Statistics are very important in B2C marketing since they help marketers identify market trends, measure the success of their campaigns but also the potential of future campaigns. Using statistics, marketers who work in B2C can identify their target audience and its characteristics and based on that they can determine what communication channels are better for achieving their marketing goals and how to adjust their marketing strategy to obtain better results.
Statistics can be used in marketing in different ways and each way has its role in B2C marketing. Since B2C industries are very competitive, creating successful marketing campaigns is an essential part of the marketers’ lives and statistics are that part that can make a huge difference in the end.
The most common use of statistics is as a source of data. This apply to B2C marketing but also to other types of business. In B2C marketing, data statistics allow marketers to determine the potential number of customers in a geographical area, to learn about the income, age and education of their potential customers but also to find out their buying preferences.
Simple data can also be used as an integrated part of a competitor’s analysis to learn about market share, longevity and the trend that determined some of their competitors’ decisions.
Statistics are also used in B2C marketing to measure customer satisfaction and brand loyalty. Using statistics to build a stronger relationship with the customers is common practice in B2C marketing, especially today when there are numerous tracking programs that analyze sale statistics. In order to create a great selling strategy, marketers look at their company’s sales but also at the industry statistics and then they come up with loyalty programs and other strategies that are meant to make the customers loyal to their brand.
Creating customized promotions and cross-selling products is another side of B2C marketing that wouldn’t be the same without statistics. A company can create a loyalty card for their customers to see what type of products each households buys. In this way they are sure their promotions will be well targeted. For example, marketers who work for a supermarket can create loyalty cards to track the products bought by their clients. If a household buys a specific type of product on a regular basis, they can create promotions for that specific audience alone. Knowing this information is also useful for new product launches since it is easier to promote the product directly to people who buy similar products than to try to advertise them to all the supermarket’s clients.

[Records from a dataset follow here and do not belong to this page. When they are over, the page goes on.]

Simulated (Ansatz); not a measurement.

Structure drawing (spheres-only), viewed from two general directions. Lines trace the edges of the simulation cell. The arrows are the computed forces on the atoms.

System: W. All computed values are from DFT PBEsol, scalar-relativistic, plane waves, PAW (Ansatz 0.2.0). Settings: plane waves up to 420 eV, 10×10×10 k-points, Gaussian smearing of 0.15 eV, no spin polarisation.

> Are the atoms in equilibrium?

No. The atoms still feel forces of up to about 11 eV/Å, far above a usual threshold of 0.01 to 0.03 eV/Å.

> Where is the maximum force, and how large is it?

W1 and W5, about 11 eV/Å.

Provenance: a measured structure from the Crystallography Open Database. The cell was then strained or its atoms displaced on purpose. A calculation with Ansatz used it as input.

Communication & Marketing Mix Modeling
Statistics are very useful for determining the best communication channels for a B2C brand. Investing in marketing without properly analyzing target audience statistics is a terrible idea. Determining the best communication channels, rating them and determining a specific budget for each channel guarantees return of investment.
Marketing mix modeling (MMM) is a type of statistical analysis that estimates the impact of various marketing tactics and campaigns on sales. This type of statistical analyses is used in B2C marketing to optimize advertising campaigns and promotional tactics. MMM is also used in digital marketing to determine the best tactics for online campaigns.